BRANDON -- The Dakota Ojibway Police Service and the organizer of an illegal smoke shop in Sioux Valley Dakota Nation appear to be on another collision course.
"Our members will continue to do their job," Dakota Insp. Marc Saindon said.
Last month, the police service executed a search warrant on a property believed to be selling illegal cut-rate cigarettes on the reserve.
The investigation was started after community members complained about the sale of cigarettes and Saindon said during a raid, officers found close to 35,000 illegal cigarettes with a cash value of more than $9,500.
As a result, two women -- Penny Arlene Antoine and Pamela Blacksmith -- face charges under the Manitoba Tobacco Tax Act.
Craig Blacksmith of the Dakota Plains First Nation told the Brandon Sun in February a temporary shop had been set up to sell cigarettes in Sioux Valley. He said Wednesday the shop is about creating economic development, something the chief and council are opposed to. He also accused the council of using the police service like a secret police force.
Saindon said those accusations have no merit.

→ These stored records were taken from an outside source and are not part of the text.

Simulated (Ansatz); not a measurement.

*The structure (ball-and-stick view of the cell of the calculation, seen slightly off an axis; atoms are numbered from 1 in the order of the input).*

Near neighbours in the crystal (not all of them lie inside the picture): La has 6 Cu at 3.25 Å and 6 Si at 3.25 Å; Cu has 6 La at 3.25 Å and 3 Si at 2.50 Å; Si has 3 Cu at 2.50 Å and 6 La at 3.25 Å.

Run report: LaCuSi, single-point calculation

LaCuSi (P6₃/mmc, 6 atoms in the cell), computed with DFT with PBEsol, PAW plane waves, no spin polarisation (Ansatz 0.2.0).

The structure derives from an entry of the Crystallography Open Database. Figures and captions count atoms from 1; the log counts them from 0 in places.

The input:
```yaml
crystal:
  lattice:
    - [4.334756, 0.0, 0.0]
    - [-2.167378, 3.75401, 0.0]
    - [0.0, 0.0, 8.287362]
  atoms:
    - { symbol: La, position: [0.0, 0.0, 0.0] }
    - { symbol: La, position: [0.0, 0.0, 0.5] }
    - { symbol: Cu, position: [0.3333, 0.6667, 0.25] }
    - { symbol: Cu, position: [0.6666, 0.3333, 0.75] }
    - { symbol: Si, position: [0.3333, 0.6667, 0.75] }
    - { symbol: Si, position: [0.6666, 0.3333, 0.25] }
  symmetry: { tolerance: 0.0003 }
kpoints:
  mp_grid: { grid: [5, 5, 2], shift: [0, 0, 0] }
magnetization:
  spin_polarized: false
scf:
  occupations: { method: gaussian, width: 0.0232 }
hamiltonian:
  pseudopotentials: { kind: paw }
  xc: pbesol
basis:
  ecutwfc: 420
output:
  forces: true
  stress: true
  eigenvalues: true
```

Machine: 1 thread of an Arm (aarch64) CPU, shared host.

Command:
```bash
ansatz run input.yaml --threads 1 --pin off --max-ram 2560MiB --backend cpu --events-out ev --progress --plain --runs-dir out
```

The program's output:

"We listen to what the chief and council bring forward, but do we work for chief and council? No we don't," Saindon said. "There is a healthy respect and distance between politics and law enforcement."
Blacksmith said the opposition he faces in the community from the chief and police service is out of "ignorance."
He said he believes the provincial tobacco tax laws give him the right to sell the cigarettes. The law states someone can possess one carton of cigarettes, 200 grams of fine-cut tobacco and 50 cigars or cigarillos: "products that are not marked or stamped for sale in Manitoba when they enter Manitoba from another province or from outside Canada."
"And yet the chief and the police service have posters out telling people that they will be charged and they are harassing community members," Blacksmith said.
Blacksmith said the store belongs to the community and each member of the community may own one carton.
Blacksmith was one of the major players in the Dakota Chundee Smoke Shop and Gaming Centre that opened in November 2011 near Pipestone. The shop was subsequently shut down after a series of raids from provincial investigators, but Blacksmith believes they will never set foot in the new store, which he expects to be finished this month. "Because it's on a reserve."
"The government wants us to be good little Indians, but this is about economic development," Blacksmith said. "We're exercising our sovereignty as Dakota people."